Minneapolis, Minn. — All My Relations Arts (AMRA), the Native American Community Development Institute (NACDI), and Hennepin Theatre Trust announced the recipients of the We Are Still Here (WASH) artists cohort for 2023–24. We Are Still Here is a collaborative project to create new public artworks for the Hennepin Theatre District and the American Indian Culture Corridor.

Lorene Pearson

Lorene Pearson. All images courtesy of the Hennepin Theatre Trust.

This season’s artist mentor is Courtney Cochran (Minnesota Chippewa Tribe, Nett Lake), who will lead the third cohort of WASH artists. They are :

  • Loriene Pearson (Winnebago)
  • Tamara Aupaumut (Stockbridge-Munsee Mohican/Oneida Nation/Brothertown* descent)
  • Aiyana M. Kline (Turtle Mountain Chippewa)
  • Olivia Seone Stern (Mississippi Choctaw/Carib Kalinago)

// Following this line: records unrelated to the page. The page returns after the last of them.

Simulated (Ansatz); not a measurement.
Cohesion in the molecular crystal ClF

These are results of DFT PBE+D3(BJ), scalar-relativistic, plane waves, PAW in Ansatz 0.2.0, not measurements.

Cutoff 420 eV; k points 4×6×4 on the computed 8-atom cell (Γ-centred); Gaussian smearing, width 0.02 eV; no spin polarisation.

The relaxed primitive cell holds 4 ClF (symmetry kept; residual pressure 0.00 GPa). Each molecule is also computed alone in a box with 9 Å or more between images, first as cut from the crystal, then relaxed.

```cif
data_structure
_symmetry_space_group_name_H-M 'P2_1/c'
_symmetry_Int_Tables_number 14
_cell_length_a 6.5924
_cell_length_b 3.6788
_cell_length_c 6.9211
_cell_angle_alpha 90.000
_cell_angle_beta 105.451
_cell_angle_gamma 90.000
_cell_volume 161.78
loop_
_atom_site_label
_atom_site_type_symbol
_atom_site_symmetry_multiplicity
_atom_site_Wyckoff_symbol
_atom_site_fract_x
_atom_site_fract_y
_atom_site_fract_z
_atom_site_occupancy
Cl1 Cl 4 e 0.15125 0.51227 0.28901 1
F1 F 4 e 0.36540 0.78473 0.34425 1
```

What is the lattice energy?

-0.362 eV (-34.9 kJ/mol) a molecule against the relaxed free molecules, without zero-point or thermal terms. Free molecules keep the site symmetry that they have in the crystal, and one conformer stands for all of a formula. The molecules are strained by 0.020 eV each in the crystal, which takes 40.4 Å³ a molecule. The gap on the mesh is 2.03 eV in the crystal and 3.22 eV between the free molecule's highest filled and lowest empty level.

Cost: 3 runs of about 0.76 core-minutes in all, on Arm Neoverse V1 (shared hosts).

For the development of the We Are Still Here initiative, All My Relations Arts partnered with Hennepin Theatre Trust to co-develop and implement a nine-month learning cohort featuring four Native American artists. Under the mentorship of multimedia artist Courtney Cochran this cohort will focus on the process, practice, and techniques that make up public/community art. Through implementing a practice based in community care, community listening, and responsiveness, the medium of community art is characterized by dialogue with the community and often involves a professional artist collaborating with people who may not otherwise engage in the arts. The work of community artists is designed to inform, engage, provoke, inspire, and reflect.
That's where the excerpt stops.